Why Should I Maintain Good Credit in a Bad Economy?

John Heath - Directing Attorney for Lexington Law
The European debt crisis. Higher unemployment. Falling stock markets. These are some of the headlines that have been transmitted over the air, internet and in newsprint this summer. These headlines and their accompanying stories have not promoted faith in our current economic condition. In fact, many believe that our economy is in crisis. With this in mind, I was recently asked by a neighbor, “Why should I maintain good credit in a bad economy?”

Even though our collective faith in the economy has been buffeted by the current economic storm, there are silver linings to the clouds currently stationed above us. The current Federal Prime Interest Rate is at a low of 3.25%. This means that the interest rates that lenders charge for initial loans and refinanced loans on large purchases such as homes and automobiles remain low. Now is simply a good time to save money on the purchase of homes and automobiles.

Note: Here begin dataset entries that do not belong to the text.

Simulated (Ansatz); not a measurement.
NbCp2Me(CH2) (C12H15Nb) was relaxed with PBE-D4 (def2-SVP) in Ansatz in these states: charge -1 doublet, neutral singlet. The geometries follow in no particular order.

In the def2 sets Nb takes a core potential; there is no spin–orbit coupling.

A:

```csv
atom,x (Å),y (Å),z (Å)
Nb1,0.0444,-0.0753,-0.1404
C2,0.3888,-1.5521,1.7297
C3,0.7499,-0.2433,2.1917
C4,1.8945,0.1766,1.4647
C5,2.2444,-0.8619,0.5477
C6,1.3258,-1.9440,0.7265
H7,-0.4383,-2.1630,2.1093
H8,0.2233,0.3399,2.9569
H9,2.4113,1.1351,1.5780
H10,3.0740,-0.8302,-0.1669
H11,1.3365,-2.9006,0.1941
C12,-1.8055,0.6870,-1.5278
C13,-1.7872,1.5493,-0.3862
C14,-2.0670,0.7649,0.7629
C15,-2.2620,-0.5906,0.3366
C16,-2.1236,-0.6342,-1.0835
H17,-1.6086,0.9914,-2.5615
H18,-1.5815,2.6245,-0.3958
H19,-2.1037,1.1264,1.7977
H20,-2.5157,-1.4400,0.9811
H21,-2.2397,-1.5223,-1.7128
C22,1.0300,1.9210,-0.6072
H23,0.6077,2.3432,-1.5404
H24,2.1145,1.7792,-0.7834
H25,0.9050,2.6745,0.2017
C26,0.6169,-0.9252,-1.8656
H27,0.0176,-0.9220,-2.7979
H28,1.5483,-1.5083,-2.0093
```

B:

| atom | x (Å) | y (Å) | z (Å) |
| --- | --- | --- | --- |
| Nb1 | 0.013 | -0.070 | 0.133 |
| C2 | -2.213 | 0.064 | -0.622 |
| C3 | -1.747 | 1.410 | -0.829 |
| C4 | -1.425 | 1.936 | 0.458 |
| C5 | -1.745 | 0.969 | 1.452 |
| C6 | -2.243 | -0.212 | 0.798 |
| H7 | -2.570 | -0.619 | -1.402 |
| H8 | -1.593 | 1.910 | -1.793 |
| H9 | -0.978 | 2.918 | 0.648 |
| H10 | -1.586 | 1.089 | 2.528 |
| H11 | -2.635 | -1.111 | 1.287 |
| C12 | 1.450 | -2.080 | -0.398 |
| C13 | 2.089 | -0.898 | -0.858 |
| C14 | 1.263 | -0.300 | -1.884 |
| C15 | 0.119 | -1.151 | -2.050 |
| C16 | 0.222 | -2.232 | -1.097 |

In order to make a large purchase on credit, you must show that you are a good credit risk. Those who assess lending risk, such as mortgage underwriters and banks, use evidence of good credit to determine whether you are capable of maintaining your financial responsibilities. Currently, scores between 620 and 650 may be sufficient to get a mortgage but you will almost certainly pay higher interest rates. On the other hand, if you have a credit score between 700 and 850, you should receive far better interest rates on loan and, as a result, will likely benefit from opportunities to save more money over time.

So, is maintaining good credit important even though we are in a bad economy? Yes. Good credit may clear the path toward saving money on the larger purchases or refinancing that you have been waiting to make.